Here’s a post that’s been sitting in my “Drafts” box for over a year, mainly as I have had difficulty finding much information (and more importantly, any pictures) to include in the post. I was fortunate last summer to get to stay with a wonderful older couple in Kyoto who take in students for short periods, running a sort of dormitory out of their house. And, by sheer coincidence, or luck or fate or something, Otousan (or “host dad”) was the grandson of a major big name Nihonga painter. Now, I must admit that when he said his grandmother’s works were going to be on display at the museum, and encouraged us to go see them, I did not recognize the name Kajiwara Hisako, and sort of feared that I was being sent to look at some majorly second-string sort of work, and would have to come back and give platitudes. But, as it turned out, Kajiwara Hisako was an extremely talented painter, and famous enough that several of her paintings featured in slide lectures given by my advisor back in Honolulu. (Now that I saw them at the museum, I recognized them from the lectures and remembered.)

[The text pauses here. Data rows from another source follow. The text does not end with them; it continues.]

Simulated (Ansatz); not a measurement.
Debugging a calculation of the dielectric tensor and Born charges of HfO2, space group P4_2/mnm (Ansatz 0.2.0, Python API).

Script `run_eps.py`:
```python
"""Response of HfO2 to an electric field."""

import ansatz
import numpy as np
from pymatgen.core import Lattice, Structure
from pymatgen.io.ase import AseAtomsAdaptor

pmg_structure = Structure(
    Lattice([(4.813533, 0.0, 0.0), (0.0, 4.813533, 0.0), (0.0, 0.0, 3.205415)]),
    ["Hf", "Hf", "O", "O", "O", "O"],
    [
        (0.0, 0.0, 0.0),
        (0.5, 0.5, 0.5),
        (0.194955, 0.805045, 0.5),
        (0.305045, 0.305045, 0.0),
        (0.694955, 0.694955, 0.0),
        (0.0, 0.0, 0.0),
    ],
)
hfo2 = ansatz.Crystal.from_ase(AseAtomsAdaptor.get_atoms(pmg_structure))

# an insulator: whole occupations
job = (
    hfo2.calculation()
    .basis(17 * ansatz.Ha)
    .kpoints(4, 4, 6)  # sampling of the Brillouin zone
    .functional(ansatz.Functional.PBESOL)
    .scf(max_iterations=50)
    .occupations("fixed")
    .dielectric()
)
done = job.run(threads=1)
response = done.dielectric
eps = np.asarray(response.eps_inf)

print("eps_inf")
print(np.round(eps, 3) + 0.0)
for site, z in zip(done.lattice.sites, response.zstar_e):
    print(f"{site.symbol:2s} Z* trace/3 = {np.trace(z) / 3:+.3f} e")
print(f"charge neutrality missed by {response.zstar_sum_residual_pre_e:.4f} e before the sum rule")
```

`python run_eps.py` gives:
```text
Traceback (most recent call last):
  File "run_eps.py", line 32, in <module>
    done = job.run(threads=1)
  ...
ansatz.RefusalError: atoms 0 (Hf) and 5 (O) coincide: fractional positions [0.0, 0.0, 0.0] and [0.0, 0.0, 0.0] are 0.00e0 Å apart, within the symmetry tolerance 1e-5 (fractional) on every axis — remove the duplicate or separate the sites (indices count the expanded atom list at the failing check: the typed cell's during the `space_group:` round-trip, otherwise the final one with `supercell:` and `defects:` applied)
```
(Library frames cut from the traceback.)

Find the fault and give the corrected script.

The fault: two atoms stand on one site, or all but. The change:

The Kyoto Municipal Museum of Art (京都市美術館) is currently hosting an exhibit of works by Kyoto-based Nihonga women painters. “Nihonga” might be summarized by describing them as neo-traditional paintings, made chiefly from the very end of the 19th, through the early decades of the 20th century, using traditional Japanese media and, to some extent, traditional themes or subjects, combined with Western influences in perspective, light and shadow and realism. The definition provided by JAANUS is more thorough.
The exhibition consisted of several rooms, one of which was dedicated solely to the work of Kajiwara Hisako (1896-1988), who, it just so happens, was the grandmother of my landlord/host-father this summer in Kyoto. I must admit that the name alone did not ring a bell, and I was a little nervous going into the exhibition that I might find that I did not much like her works, or did not have much to say about them, and that the ensuing conversation with my host dad would be somewhat awkward. But, to my surprise, not only was I truly taken by some of her works, but I recognized some of them from the survey of modern/contemporary Japanese art I took last year, and furthermore, sadly, pretty much none of the other works in the exhibition (by other artists) grabbed my attention or interest.
The 日本人名大辞典 (Japan Biographical Encyclopedia) doesn’t reveal anything too interesting about her life, I’m afraid, but I must say I found her work not only visually attractive, and of course masterful, but also quite dense with meaning and ripe for interpretation and comment. It would seem that her subject of choice is women, often depicted in elegant surroundings and beautiful kimono (though some are quite the opposite – one particularly famous work depicts poor girls, dirty, wearing rags, and missing teeth), but nearly always shown as very real people, their individuality and emotions expressed very much in their faces and their bodies. In particular, her women seem almost always to be tired, bored, or otherwise weighed down by the realities of everyday (modern) life. Whether it is the physical exhaustion of working long hours at the office/workshop/factory, like the woman in “Tram Stop Towards Nightfall” (暮れゆく亭留所, 1918), or the implication of the pressures of being a woman in a male-dominated world, Kajiwara’s figures always seem to be far more expressive, individualized, and real – in the sense of possessing real concerns, and dealing with the difficulties of real life – than, for example, those of earlier Japanese painters of Japanese beauties such as Utamaro. One could assume, simply, that since Kajiwara was a woman, she understood women and wanted to represent their emotions, identity, and problems in a way that Utamaro, as a man, did not, but I think there’s a lot more to it than that… and that discussion could be a whole book unto itself.